Preserving digital heritage data for future generations: CASPAR project
The amount of digital data being produced across various disciplines is increasing at an exponential rate. But this information might not be around for future generations: the format used to store it is often incompatible with rapidly changing technologies (e.g. changes in hardware and/or software) and data quickly becomes inaccessible.
The EU-sponsored, large-scale Cultural, Artistic and Scientific knowledge for Preservation, Access and Retrieval project (CASPAR) addressed the growing challenge of preserving digital information, upon which society is increasingly dependent although it is intrinsically fragile.
UNESCO was part of the CASPAR team and contributed with digital heritage expertise. The team created a framework of tools and infrastructure components to support the end-to-end preservation of all types of digitally encoded information and thus help producers, curators and users of digital resources share the burden of their preservation.
The huge breadth of users and types of digital information against which CASPAR was tested was of particular importance, including:
- ESA satellite data and a variety of scientific data from the Central Laboratory of the Research Councils (CCLRC), and
- Cultural data from UNESCO heritage sites and French institutions that fostered the development of electronic music, such as the National Audiovisual Institute- Musical Research Group (Institut National Audiovisuel, Groupe de Recherches Musicales, INA-GRM) and the Institute for music/acoustic research and coordination (Institut de Recherche et de Coordination Acoustique-Musique, IRCAM).
UNESCO provided data centred on or associated with World Heritage sites. The type of data included legal texts, site descriptions, historic documents, laser scans, 3D models, virtual tours, satellite images and maps, among others.
Partners of the UNESCO-ESA ‘Open initiative on the use of space technologies for the protection of Heritage sites’ helped to provide sample data. For example, ETH-Zurich provided information on the Bamiyan Buddhas carved into the Afghan cliffs around the third century AD and destroyed in 2001. The Via Apia in Rome was also used as a main sample, with laser scanner measurements and satellite images used to model the associated cultural landscapes, virtual tours and virtual reconstruction of the site.
Other types of cultural data were provided by INA-GRM, which manages the French public radio and TV archives, and by IRCAM, an institution focused on electronic music that preserves components of scores, pieces of computer codes and instructions and documents indicating author’s motivations, to preserve the intelligibility or a minimal understanding allowing for future performances of the work.
Protecting data acquired by satellites for future generations is of utmost importance because it allows for the continuity of datasets. For example, scientists will be better able to understand and detect trends in global warming in fifty years’ time if they can still access today’s climate change data and apply this knowledge to ongoing natural phenomena.

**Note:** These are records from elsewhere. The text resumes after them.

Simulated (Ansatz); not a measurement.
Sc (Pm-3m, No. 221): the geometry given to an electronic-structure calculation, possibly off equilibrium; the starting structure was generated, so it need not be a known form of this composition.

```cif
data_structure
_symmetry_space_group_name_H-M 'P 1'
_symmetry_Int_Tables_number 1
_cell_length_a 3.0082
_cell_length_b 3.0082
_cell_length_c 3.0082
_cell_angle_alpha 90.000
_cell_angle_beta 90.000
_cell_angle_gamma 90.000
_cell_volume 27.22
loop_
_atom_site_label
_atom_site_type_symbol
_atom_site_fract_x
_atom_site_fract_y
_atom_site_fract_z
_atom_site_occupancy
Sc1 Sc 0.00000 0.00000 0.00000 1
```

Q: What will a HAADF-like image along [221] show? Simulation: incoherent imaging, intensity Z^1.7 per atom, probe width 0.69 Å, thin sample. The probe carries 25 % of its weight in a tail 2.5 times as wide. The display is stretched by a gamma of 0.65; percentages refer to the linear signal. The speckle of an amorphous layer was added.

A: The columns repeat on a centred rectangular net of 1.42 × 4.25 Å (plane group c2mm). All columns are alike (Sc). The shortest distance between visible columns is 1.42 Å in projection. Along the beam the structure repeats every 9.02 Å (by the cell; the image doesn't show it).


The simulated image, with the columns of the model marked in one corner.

The volume of data generated in environmental science is projected to increase radically over the next few years. ESA satellites, such as Envisat, ERS-2 and Meteosat Second Generation, are currently generating around 1,000 Gigabytes of data per day. With the upcoming launch of the new MetOp satellites, the daily data volume generated by ESA will continue to increase at an accelerated rate. ESA’s mandate is to maintain archives of the data gathered by each satellite during ten years following the end of the mission. Currently ESA is using funds from various ongoing programmes to maintain these historical bit streams in accessible archives.
In the long term, sustainable preservation of this information will require the logical integration of many more pieces of data and objects, such as the conditions under which the instruments were operated, the system and software environment used to gather the signal, and the algorithms used to manipulate the acquisition bit stream. All this information is required systematically for all instruments and missions, in a dedicated programmatic vision.
Within the CASPAR project, selected ESA satellite data streams will be the first objects to demonstrate how the proposed preservation platform architecture can be applied to handle complex digital objects. ESA will not only provide the necessary satellite data and associated information, but also the operational experience and demonstration infrastructure.
The Global Ozone Monitoring Experiment (GOME), launched on the ERS-2 satellite in April 1995, is set to be the first candidate. Since 1996, ESA has been delivering GOME global observations of total ozone, nitrogen dioxide and related cloud information to users via CD-ROM and the internet.
The project established an authoritative foundation methodology for digital preservation activities. The guiding principle was the application of the Open Archival Information Systems Reference Model (OAIS, ISO 14721).
The UNESCO World Heritage test-bed dealt with preservation of all data necessary to document, visualise and model cultural heritage sites. CASPAR provided a valuable resource to assist conservation experts in restoring the associated site even when its original state changes or deteriorates.
Further, through training and dissemination activities, CASPAR contributed to raising awareness about the critical importance of digital preservation among the relevant user-communities. This should facilitate the emergence of a more diverse offer of systems and services for the preservation of digital resources.
The CASPAR infrastructure components and tools proved to be applicable to essentially all types of digitally encoded information, whether from an archival or contemporary source. This is important because the artefacts created in the preservation process, for example for access control, will also require preservation, as will the CASPAR key components themselves.
As digital information is simultaneously becoming more ubiquitous, indispensable and fragile, there is a need to provide tools and techniques for secure, reliable and cost-effective preservation of digitally encoded information for the indefinite future.
Almost every piece of information we access today is stored in digital form somewhere –just think of digital cameras, mobile phones, not to mention our personal and professional information spread across e-mails, electronic documents and spreadsheets, social networking sites and blogs. It's difficult to imagine life without digital data in this information age. But who manages it? And, more importantly, who will preserve it? CASPAR addresses this challenge!